This is in response to the decision of the Leeward Island Airline Pilots’ Association (LIALPA) to withdraw from the six-member committee that was set up in December 2016.
The union advocate for the pilots argued a week ago, that the document outlining the mandate of the committee, seeks to stifle the rights of the association.
Dr Holder, who spoke to OBSERVER media from Barbados on the weekend, dismissed the suggestion and said Liat was not attempting to muzzle LIALPA.
He said the joint LIALPA/Board of Directors committee is a very good idea and should not be abandoned.
Holder added that forging a better working relationship between the pilots and the airline is key to ending disruptions that have led to customers not getting the best service that can be given and which they deserve.
The Liat board chairman said he will talk to his colleagues to ensure the idea does not die.
The committee comprises three members of the board of directors and three representatives from LIALPA.
The mandate of the committee speaks to building and fostering a higher level of trust between the association and the company, and calls for the establishment of a protocol for communications between the two.
The mandate also said there is to be no threatening communication or ultimatums to management and no disrespect to the management and Board of Directors either through letters, emails, radio shows or social media.
It also asked for a commitment by both parties to keep internal matters out of the public eye as the reputational damage to Liat hurts everyone. The pilots and Liat often square off publicly.
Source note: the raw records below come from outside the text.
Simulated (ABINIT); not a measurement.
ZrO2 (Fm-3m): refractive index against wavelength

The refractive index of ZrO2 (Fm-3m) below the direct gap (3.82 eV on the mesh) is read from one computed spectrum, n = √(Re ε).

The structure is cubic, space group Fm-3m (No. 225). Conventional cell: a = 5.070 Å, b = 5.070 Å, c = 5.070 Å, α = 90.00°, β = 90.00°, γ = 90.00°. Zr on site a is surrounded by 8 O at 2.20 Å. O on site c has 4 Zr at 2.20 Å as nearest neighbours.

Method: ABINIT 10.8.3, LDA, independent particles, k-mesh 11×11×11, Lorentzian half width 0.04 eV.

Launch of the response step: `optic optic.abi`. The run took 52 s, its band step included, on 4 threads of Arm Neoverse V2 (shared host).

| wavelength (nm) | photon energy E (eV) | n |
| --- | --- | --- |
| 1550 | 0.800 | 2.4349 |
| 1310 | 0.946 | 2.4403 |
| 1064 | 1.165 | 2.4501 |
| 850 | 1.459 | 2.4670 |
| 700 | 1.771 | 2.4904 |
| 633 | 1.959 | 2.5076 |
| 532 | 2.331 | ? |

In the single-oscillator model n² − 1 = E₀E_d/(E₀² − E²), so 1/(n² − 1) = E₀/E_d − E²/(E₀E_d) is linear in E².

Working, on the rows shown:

Last evening, LIALPA President Captain Carl Burke reiterated the pilot’s stance and said the mandate ought to be revised.
Last week, he said, “The draft mandate did not reflect what was discussed at that December 1 [2016] meeting. We [wrote] to Mr Solomon expressing our disappointment in the direction in which the committee wanted to steer the negotiations. The draft mandate from the board was clearly trying to remove our constitutional rights and also our labour rights under the Antigua & Barbuda Labour Code.”